Blast Apart Biases By “Thinking In Bets”

Is there a high-speed underground transcontinental railroad that extends underground from coast to coast in the United States?

I’m not sure. You might not be sure either.

Common knowledge suggests no. The bias, therefore, would say “no.” The existence of such a transportation system isn’t realistic. When would something like that have been built? How would it have been built? Tunneling through a mountain can take months – is it even possible to cross the entire continent underground without attracting too much attention?

Despite the bias, conspiracy theories turn out to be true sometimes.

As far as the high-speed underground transcontinental railroad, you and I haven’t been poking around Area 51 where the train is supposed to originate from. We’re not allowed on the base. It’s top secret. We don’t know first hand whether a system like that is real.

We haven’t seen a train station for this high-speed railroad with our own eyes. We haven’t ridden the supersonic railroad. To accept the existence of the supersonic underground railway, we’re going to have to take the word of a man writing on the internet, giving an interview on Coast to Coast AM.

With nothing more to go on than that, it can be hard to believe.

It would be much easier to believe if we rode this underground railroad and emerged in, say, downtown Dallas in minutes or at least six to seven hours later.

It’s not hard to believe in trains. Nobody has a bias against that. Having ridden the Sunset Limited and the Texas Eagle, I have no trouble in believing in the existence of Amtrak. Millions of people ride on trains.

This transcontinental mag-lev train, not so much.

When would the technology have progressed far enough for it to be built? Could something like that have been built in secret when it has been a struggle to get high-speed trains built in California and Texas?

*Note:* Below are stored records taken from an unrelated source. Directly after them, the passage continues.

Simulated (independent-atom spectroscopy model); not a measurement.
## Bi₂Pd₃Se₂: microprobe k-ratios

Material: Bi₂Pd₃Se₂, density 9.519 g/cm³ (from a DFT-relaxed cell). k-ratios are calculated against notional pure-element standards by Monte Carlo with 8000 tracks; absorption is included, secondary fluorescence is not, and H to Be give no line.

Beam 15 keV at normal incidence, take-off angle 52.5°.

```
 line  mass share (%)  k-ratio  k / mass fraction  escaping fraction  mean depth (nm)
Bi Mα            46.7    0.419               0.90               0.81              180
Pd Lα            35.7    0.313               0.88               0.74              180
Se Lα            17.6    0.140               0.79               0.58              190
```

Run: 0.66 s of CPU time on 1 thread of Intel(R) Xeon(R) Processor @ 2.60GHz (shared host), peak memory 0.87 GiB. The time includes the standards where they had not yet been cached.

Trains able to go about 200 miles per hour are nothing new. Japan has had such a train since 1964.

The technology to build a tunnel is definitely nothing new. People have been building tunnels for hundreds of years.

The man talking on the radio can be dismissed. He sounds crazy. The things he said are too hard to believe readily. He doesn’t say 200 mph, he says 10,000 mph.

Maybe that figure is exaggerated. Who knows?

Yet, people can be surprised, absolutely stunned. There are secrets out there. Plenty of them. Plenty of bias toward “couldn’t be, shouldn’t be!”

For example, who could have suspected that the head of the House Committee on Un-American Activities, a government commission dedicated to rooting out communist and Nazi infiltrators was actually on the payroll of the Soviet Union? New York Rep. Samuel Dickstein was an eleven-term congressman. Aren’t congressmen vetted by the voters and their party? Wouldn’t a congressman be above reproach? Wouldn’t a congressman have every incentive to avoid an out-and-out bribe that would come to the modern-day equivalent of over $21,000 per month?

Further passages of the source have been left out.